Market news
07.06.2012, 07:59

Stocks: Wednesday’s review

Asian stocks rose, with the MSCI Asia-Pacific Index heading for its biggest two-day advance in five months, as reports showed Australia’s economy expanded twice as fast as economists estimated and U.S. service industries grew.

Nikkei 225 8,533.53 +151.53 +1.81%

S&P/ASX 200 4,055.3 +11.61 +0.29%

Shanghai Composite 2,302.53 -9.39 -0.41%

Westfield Group, the world’s biggest shopping center operator by assets, advanced 3.5 percent in Sydney.

Sharp Corp., Japan’s largest maker of liquid-crystal displays, rose 6.9 percent.

Tokyo Derica Co., which sells women’s leather handbags, surged 17 percent after canceling a share sale.


European stocks surged the most in six months after the European Central Bank held its benchmark interest rate at a record low and said it’s ready to act if necessary as the growth outlook dims.

ECB President Mario Draghi said officials are ready to add more stimulus to the euro region’s economy if necessary, while damping expectations that another round of three-year funding for banks is imminent.

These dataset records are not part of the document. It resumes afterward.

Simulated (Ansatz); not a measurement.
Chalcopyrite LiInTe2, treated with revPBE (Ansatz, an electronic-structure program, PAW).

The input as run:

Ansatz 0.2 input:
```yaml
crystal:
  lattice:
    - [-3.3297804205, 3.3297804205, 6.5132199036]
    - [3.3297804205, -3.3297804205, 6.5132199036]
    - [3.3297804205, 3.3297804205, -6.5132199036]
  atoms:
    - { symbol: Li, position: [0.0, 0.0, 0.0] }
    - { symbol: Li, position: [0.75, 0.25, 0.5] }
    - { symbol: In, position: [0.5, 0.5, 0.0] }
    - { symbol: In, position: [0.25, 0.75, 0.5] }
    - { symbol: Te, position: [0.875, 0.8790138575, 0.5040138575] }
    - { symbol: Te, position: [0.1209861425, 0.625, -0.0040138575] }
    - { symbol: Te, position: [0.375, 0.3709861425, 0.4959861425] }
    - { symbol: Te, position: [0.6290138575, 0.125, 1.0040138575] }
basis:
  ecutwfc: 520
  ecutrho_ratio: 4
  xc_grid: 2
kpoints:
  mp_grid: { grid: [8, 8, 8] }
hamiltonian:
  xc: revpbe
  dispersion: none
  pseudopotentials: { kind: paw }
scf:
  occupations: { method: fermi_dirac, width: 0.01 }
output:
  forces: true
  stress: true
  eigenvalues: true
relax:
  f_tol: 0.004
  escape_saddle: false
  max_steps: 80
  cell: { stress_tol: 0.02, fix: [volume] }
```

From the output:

National benchmark indexes climbed in all 17 western European markets that were open. Germany’s DAX rose 2.1 percent, while the U.K.’s FTSE 100 gained 2.4 percent in its first day of trading this week after a two-day holiday for the royal jubilee. France’s CAC 40 also rallied 2.4 percent.

A measure of mining companies climbed the most of the industry groups on the Stoxx 600 after copper rose in London. Copper miners Kazakhmys Plc and Vedanta Resources Plc advanced 7.4 percent to 714.5 pence, and 9.1 percent to 963.5 pence, respectively.

Lloyds Banking Group Plc rose 5.2 percent to 27.05 pence after agreeing to sell 809 million pounds of Australian corporate real estate loans to a Morgan Stanley and Blackstone Group LP joint venture for about 388 million pounds in cash.

Royal Ahold NV paced declining shares, falling 4.2 percent to 9.18 euros after the owner of Stop & Shop grocery stores reported first-quarter earnings that missed estimates.


U.S. stocks rallied, giving benchmark indexes their biggest gains in 2012, on speculation global policy makers will take steps to stimulate economic growth.

Equities rallied today as European Central Bank President Mario Draghi said officials stand ready to act as the euro region’s outlook worsens. Federal Reserve Bank of Atlanta PresidentDennis Lockhart said extending Operation Twist, the program to lengthen maturities of debt on the U.S. central bank’s balance sheet, is an “option on the table.”

The U.S. economy maintained a moderate pace of growth, according to the Fed’s Beige Book survey of business conditions. The policy-setting Federal Open Market Committee meets June 19-20 to consider whether more stimulus is needed.

All 10 groups in the S&P 500 rose today as energy, financial and industrial shares had the biggest gains. Bank of America (ВАС) increased 7.6 percent, the most in the Dow, to $7.64. Caterpillar (САТ), the largest maker of construction equipment, added 3.6 percent to $86.66.

Home Depot (HD) rose 3.4 percent to $50.60. The timing of its share repurchases will not have a material impact on the diluted earnings per share in that period, the retailer said.

Chesapeake Energy Corp. jumped 7.1 percent, the most since Aug. 11, to $18.21. The company is in advanced talks to sell pipelines to Global Infrastructure Partners for more than $4 billion, said two people with knowledge of the matter.

Iron Mountain Inc. surged 14 percent, the biggest gain in the S&P 500, to $32.32. The document-storage company approved a plan to convert to a real-estate investment trust and increased its quarterly dividend by 8 percent.